Brandon and the Rural Cloth team have a big dream: to become a brand as well-recognized as Patagonia but made for rural consumers who affiliate with a rural lifestyle.
“We continue to progress and make really premium fashion products for that rural consumer,” Brandon told me. “I hate to keep using this reference because I'm not naive enough to think that people don't realize how it sounds, but we want to be something like Patagonia. I mean, not like their brand, but at the same level. And I know how it sounds. Patagonia was started in like 1973, right? They're a really established company and brand. But we want to become that level of product for a rural consumer that speaks to the rural consumer.”
Brandon describes his customers as caring about things that evoke a sense of American-ness. Things like football, tailgating, spending family time with their kids, and supporting the American farmer.

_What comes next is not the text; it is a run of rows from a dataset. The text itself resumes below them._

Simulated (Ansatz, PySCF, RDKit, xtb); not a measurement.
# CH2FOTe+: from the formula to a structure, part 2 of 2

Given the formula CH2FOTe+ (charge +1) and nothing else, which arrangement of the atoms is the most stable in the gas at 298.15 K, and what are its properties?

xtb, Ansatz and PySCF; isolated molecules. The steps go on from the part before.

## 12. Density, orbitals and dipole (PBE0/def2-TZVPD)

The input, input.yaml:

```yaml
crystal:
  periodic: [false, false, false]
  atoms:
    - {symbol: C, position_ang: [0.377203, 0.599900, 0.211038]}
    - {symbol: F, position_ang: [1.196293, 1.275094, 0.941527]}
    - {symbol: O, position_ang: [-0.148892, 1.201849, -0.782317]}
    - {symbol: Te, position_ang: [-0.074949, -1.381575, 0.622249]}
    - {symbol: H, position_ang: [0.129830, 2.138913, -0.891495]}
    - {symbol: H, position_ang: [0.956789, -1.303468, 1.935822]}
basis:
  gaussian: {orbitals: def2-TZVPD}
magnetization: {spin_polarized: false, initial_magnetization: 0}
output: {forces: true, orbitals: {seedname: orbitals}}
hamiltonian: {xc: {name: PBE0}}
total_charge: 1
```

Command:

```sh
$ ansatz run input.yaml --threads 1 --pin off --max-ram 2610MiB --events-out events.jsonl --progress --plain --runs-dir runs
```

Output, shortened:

“I don't expect all of our customers to be farmers by any means,” Brandon told me. “I don't want them to be. I just want them to have an affinity with that lifestyle. What’s important to us is that, people understand that we're making our products so that when they put our jacket on or when they put our hat on, it's going to remind them of a memory or a way of life that they appreciate. And it may be their current way of life, like if they live in rural Georgia or rural Oregon or whatever. Or it may be somebody from the city that looks at our jacket and it reminds them of a time in 1985 on their grandparents' farm. We want to create products that are ultra-functional, super-premium, and have a very real connection with the lifestyles that our customers live.”